Software ecosystem caveat: PyTorch Geometric and DGL are the dominant GNN frameworks, and both are heavily optimized for NVIDIA CUDA. Metal/MPS support (for Apple Silicon) is limited and significantly less mature. If the target hardware is Apple Silicon (per the M5 Max/Ultra analysis in the project), GNN-based approaches face a software ecosystem limitation that serialized-transformer approaches do not.

4.3. Approach C: Hybrid Structure-Aware Transformers

Architecture: A transformer backbone with structural information injected into the attention mechanism, positional encodings, or training objectives.

When to use: When you want to benefit from pretrained transformer weights (which encode broad code understanding) while adding structural awareness. This is the current state of the art for most code understanding benchmarks.

Canonical examples:

GraphCodeBERT [3] — The model takes as input a concatenated sequence: [CLS] + code tokens + [SEP] + data-flow variable nodes. A graph-guided masked attention function controls which code tokens can attend to which data-flow nodes, preventing irrelevant structural noise. The model is pretrained with three objectives: (a) masked language modeling on code tokens, (b) edge prediction on data-flow edges, and (c) node alignment between code tokens and data-flow variables. The result is a transformer that has learned to “prefer structure-level attentions over token-level attentions” in tasks like code search [3].

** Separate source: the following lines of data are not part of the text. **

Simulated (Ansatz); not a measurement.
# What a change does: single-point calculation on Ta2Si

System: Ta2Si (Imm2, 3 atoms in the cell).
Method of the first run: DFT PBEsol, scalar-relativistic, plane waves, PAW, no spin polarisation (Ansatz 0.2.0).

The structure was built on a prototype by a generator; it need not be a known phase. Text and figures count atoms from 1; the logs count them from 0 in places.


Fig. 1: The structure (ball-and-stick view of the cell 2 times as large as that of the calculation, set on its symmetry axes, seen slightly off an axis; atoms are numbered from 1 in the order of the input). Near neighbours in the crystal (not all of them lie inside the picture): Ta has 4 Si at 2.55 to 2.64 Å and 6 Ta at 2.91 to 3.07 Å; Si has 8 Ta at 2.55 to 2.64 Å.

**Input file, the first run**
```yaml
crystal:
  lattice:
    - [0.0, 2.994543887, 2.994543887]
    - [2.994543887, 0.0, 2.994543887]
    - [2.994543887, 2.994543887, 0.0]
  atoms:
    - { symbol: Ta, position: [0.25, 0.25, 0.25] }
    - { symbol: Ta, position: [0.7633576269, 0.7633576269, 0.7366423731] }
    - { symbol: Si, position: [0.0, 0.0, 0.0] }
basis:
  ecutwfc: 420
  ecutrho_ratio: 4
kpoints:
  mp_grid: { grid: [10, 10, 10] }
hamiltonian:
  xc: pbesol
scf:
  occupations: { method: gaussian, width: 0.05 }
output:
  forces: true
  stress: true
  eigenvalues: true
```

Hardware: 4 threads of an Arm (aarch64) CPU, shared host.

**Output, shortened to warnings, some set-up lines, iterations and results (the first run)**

SAT [10] — A plug-and-play fine-tuning method applicable to any transformer-based code model. During fine-tuning, SAT computes the shortest-path distance matrix between AST leaf nodes, extracts the attention matrix from the transformer’s multi-head attention blocks, and adds a Sinkhorn divergence loss between the two. This additional loss term encourages the model to learn attention patterns that respect the code’s syntactic structure, without modifying the transformer architecture itself [10]. SAT showed greater improvement in low-resource fine-tuning scenarios [10].

Tree-Enhanced CodeBERTa [15] — Adds tree-based positional embeddings (depth embedding + sibling index embedding) to the standard position encoding. The additional parameters amount to approximately 0.945% of the base model [15]. The embeddings are generated by parsing code with Tree-sitter, computing AST node depth and sibling position, and looking up learned embedding vectors that are added to the standard positional encodings.

GPU requirements for this approach:

The base GPU requirement is the same as for Approach A (it depends on sequence length and model size), plus the overhead of computing and storing structural matrices. For GraphCodeBERT-scale models (125M parameters, RoBERTa-base architecture), fine-tuning fits on a single consumer GPU. For larger models (1B+ parameters) with structural augmentation, the overhead is:

  • One N×N matrix per structural relationship type (ancestor-descendant, sibling, data-flow, etc.), stored in memory during the forward pass.
  • For N = 512 (CodeBERT’s max sequence length), each matrix is 512 × 512 × 4 bytes ≈ 1 MB. Negligible.
  • For N = 8,192, each matrix is 8,192 × 8,192 × 4 bytes ≈ 256 MB. Significant if multiple relationship types are used.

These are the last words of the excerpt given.